The man after whom the Cusack Stand is named was an influential figure in Irish life in the latter part of the nineteenth century.
A professor, a Gaelic Leaguer and a newspaper founder (he wasn't especially successful in the latter endeavour), Cusack was a garrulous type who made a big impression around Dublin town.
He was unflatteringly portrayed in 'Ulysses', with the character of 'The Citizen', the anti-semitic ultra-nationalist who lobs a biscuit tin at Leopold Bloom, being based on his personality (or at least the portraits of his personality that Joyce had read).
Shortly before the foundation of the Gaelic Athletic Association, he took his Dublin Metropolitan hurling club - which used to play out of the Phoenix Park - down to the west to take on the Killimor hurling team in Ballinasloe. Incidentally, the earliest evidence of written rules for the sport of hurling were the Killimor rules of 1869.
Cusack was bullish beforehand and boldly asserted that hurling represented the spirit of the nation.
Hurling is the most dangerous game ever played on this planet. The game was invented by the most sublimely energetic and warlike race the world has ever known.

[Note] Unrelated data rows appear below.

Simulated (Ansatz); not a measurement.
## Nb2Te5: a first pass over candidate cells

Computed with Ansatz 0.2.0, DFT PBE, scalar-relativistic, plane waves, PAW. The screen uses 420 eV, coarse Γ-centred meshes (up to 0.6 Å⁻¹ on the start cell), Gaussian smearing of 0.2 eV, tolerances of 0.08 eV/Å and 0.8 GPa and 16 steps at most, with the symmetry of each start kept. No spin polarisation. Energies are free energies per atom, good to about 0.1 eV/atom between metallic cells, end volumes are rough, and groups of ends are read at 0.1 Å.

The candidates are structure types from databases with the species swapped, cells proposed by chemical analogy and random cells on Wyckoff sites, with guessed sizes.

He wasn't so boastful afterwards as his team of Dublin based sophisticates were badly beaten up by the Ballinasloe fellas. The setback prompted him to go whinging to the Irish Times, of all papers, where he lamented Killimor's rough-house 'tactics'. No doubt, the Killimor boys responded by saying they didn't do tactics.
Cusack was no stranger to grand claims.
As Paul Rouse has detailed in his latest book, 'Sport and Ireland: A History', Cusack used his newspaper 'The Celtic Times' to push the idea that the game of chess had been invented in Ireland.
And he meant actual chess. We can confirm he was not merely talking about Ulster football in metaphorical terms when he said this.
Yes, the game of Garry Kasparov and Bobby Fischer was invented in Ireland, according to Cusack. Historian Brian Nugent has also documented his claims. Here is what he wrote in his paper 'The Celtic Times' in 1887.
This week we give our readers a few introductory paragraphs about chess. We earnestly recommend our readers fall into line with us here, as they have done on the hurling field... We cannot hurl very well when night sets in, but we can then cultivate our minds, and we know no better skill game better calculated to do this than the peaceable warlike game of chess... It ought to be played because it was Irish and National, and especially because it was the principal instrument of culture among the most glorious people that ever lived in Ireland - the Fenians of ancient Erin.
Cusack went on the claim that the reason there are 32 pieces on a chess board is because there are 32 counties in Ireland.
What a pity then that Ireland have struggled so much at chess in the past couple of centuries. We're doing worse at a sport we invented than the English are doing at the ones they invented.
The only Irish chess grandmaster is one Alexander Baburin who doesn't even qualify under the Granny rule. We can confidently assert that both of his grannies were born in eastern Europe. No, like Trent Johnston he qualifies via the residency rule, having lived in Dublin for twenty years.